Kryoflux is great for that. https://www.kryoflux.com/?page=kf_features

1 comments

Or if you prefer free-as-in-speech kit, there's also Discferret (www.discferret.org) and a ton of other similar community-developed tools :)

(Full disclosure: I'm one of the guys behind Discferret but it hasn't seen much dev work recently due to lack of time on my part)

Seems the correct project URL is : https://discferret.com

That's interesting i was not aware of this project. I'll take a further look asap. Is there some feature/comparison sheet with Kryoflux available ?

Sorry, quite correct. Apparently I can't even remember my own domain name!

It'll do exactly what a Kryoflux can do, including flux-transition-level read and write. (I'm not sure if the Kryoflux can write). The big differences are that it has a complete Shugart drive interface which matches what floppy drive datasheets advise -- so it's fully open-collector, with the right type of gates.

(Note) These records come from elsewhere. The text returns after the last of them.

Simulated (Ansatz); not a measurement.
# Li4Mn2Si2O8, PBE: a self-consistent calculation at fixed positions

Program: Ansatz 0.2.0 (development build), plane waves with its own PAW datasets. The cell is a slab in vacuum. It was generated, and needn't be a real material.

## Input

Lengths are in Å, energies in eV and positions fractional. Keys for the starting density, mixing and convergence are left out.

This also makes it very flexible -- it's been used to read ST506 MFM/RLL drives and decode the resulting output. It's been connected to NEC 8-inch drives with non-Shugart interfaces.

Its only major problem was that it was expensive - about $150 per unit. You could probably get that down a lot by using a more appropriate FPGA. If I did it again, I'd probably use a Lattice MachXO and the Yosys/Nextpnr toolkit, and possibly an STM32 microcontroller.

Practically speaking if you didn't need Winchester support, you could probably use the STM32's timer and PWM peripherals with DMA reload, leaving a single-chip solution with a bit of LSTTL for the drive interface.

Heads up, store.discferret.com isn't resolving.
The store closed years ago. I was working 7am-6pm for a long while and just didn't have the time to put in.

I still have about a dozen boards and a few components, actually. Look me up on Twitter (@philpem) or Mastodon (m0ofx@mastodon.social) if you're interested in a board, my usual offer is "beer money plus shipping" :)

Thank you for theses details. Kryoflux can write back a read raw stream or some common image formats (IFP, ADF, G64 etc.)
Oh, wow. This is pretty cool. I've got some fairly oddball 5 1/4" disks from the 1980's that I'd like to try to preserve, and this looks like it would do the job. I'll echo what another comment says-- the store URL isn't resolving. I'd love to purchase one of these units.

I thought about using Kryoflux in the past, but their licensing is a complete non-starter for me. I'm not going to purchase hardware and license software that limit what I am allowed to do with it.

Unfortunately I don't sell the ready-made units any more -- they're just not cost-effective to sell like that at a price the market will bear.

I want to do a redesign with more cost-effective components (an STM32 Nucleo and a shield or Morpho backpack is one idea I'm considering).

I do have some PCBs left over, a bill of materials and can give you some guidance with part substitutions if you want to DIY one. Feel free to drop me a note on Twitter (@philpem), Mastodon (https://mastodon.social/@m0ofx) or email (via www.philpem.me.uk) if you're interested.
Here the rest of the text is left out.